This past summer, I worked as an undergraduate assistant for The 2019 Tepoztlán Institute for the Transnational History of the Americas in Tepoztlán, Morelos, Mexico, under my mentor, and this year’s director of the institute, Dr. David Kazanjian. The conference is dedicated to opening a respectful, genuine dialogue between academics, professors, and graduate students throughout the Americas around critical issues and points of contention in the Americas. This selected topic for this year’s institute was “Bodies of Water: Flows, Wars, Floods, Wakes.” As such, much of our discussion in group sessions centered around power of water as both a driver of peace and prosperity as well as one of destruction and colonialism. Many of these stories have roots in the slave trade and the colonial era, and many more continue to be told today.
Prior to participating in these conversations, Dr. Kazanjian and I prepared for the conference by discussing the assigned theory readings once a week for about eight weeks. These meetings were helpful in that I felt better prepared going into the conference having talked about ideas and themes I had extracted from the theory readings. It also provided an opportunity to learn new things about the history of the Americas that I had not been previously exposed to. As the conference approached, he and I (along with other members of the Tepoztlán Collective) met in Tepoztlán in order to prepare logistically for the arrival of about 70 participants and some of their families. Paired with a graduate assistant from Penn’s English department, Nick Millman, we carried out numerous tasks depending on the needs of the conference. This included making signs, putting up posters around Tepoztlán, and arranging nametags for the participants. In this part of the process, I learned a lot about what goes into making a conference sail smoothly, and got to know members of the Tepoztlán collective in the process.
When the conference began, I participated in daily discussions among other academics and graduate students about theory readings, participant papers, and their relationship with the theme of the conference. In two such discussions, I was assigned for the role of “dominatrix,” in charge of mediating conversation, making sure everyone is encouraged to speak, and ensuring no one person dominates the conversation. In other sessions, I was tasked with translating between English and Spanish for those who needed it.
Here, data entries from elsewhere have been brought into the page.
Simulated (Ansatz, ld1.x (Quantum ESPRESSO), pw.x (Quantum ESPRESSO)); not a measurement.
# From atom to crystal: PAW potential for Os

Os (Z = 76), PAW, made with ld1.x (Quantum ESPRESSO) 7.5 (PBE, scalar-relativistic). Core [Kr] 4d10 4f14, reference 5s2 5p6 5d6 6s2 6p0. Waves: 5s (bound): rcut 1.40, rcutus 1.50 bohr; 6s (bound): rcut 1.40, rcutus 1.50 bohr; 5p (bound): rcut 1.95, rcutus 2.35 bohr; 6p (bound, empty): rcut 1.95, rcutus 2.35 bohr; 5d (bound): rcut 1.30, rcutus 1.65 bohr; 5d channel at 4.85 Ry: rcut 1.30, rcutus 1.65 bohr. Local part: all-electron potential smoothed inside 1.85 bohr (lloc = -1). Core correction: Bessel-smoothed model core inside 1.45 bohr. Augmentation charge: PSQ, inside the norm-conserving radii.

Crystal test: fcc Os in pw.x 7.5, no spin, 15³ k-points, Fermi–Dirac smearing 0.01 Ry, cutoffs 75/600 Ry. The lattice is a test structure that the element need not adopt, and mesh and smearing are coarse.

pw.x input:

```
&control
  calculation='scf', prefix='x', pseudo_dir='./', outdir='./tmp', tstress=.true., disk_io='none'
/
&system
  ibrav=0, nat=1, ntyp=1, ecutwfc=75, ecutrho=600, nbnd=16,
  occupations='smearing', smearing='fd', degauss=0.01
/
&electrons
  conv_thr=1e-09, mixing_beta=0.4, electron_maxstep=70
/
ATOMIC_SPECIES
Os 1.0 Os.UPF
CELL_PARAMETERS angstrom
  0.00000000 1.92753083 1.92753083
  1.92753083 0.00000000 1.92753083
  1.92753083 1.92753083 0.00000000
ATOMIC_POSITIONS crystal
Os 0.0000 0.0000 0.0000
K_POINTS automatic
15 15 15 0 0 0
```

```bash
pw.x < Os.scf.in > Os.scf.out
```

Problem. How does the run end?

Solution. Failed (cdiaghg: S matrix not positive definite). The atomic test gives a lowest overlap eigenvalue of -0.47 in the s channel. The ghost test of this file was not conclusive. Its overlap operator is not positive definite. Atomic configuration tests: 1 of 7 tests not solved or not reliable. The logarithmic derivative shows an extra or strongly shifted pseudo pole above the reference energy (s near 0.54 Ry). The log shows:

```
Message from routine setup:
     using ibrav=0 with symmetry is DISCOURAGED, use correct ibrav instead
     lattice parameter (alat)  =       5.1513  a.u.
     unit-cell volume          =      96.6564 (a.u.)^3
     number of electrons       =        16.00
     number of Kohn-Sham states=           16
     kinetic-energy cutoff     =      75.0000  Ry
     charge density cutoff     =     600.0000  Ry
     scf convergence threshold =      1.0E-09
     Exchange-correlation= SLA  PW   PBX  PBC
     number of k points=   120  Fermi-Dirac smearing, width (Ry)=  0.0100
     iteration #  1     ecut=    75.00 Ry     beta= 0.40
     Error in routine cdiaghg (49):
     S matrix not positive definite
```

Beyond the knowledge I soaked in from the institute, perhaps the most important part of the journey was the exposure to academia and the experience of engaging in both professional and casual conversations with professors and academics. Tepoztlán, I was told, is a non-traditional conference in that it is meant to create such an atmosphere for all who attend, despite your level of research or education. I was compelled by the conducive setting and rich content, and I am excited to continue studying some of the important issues that I learned about in Tepoztlán.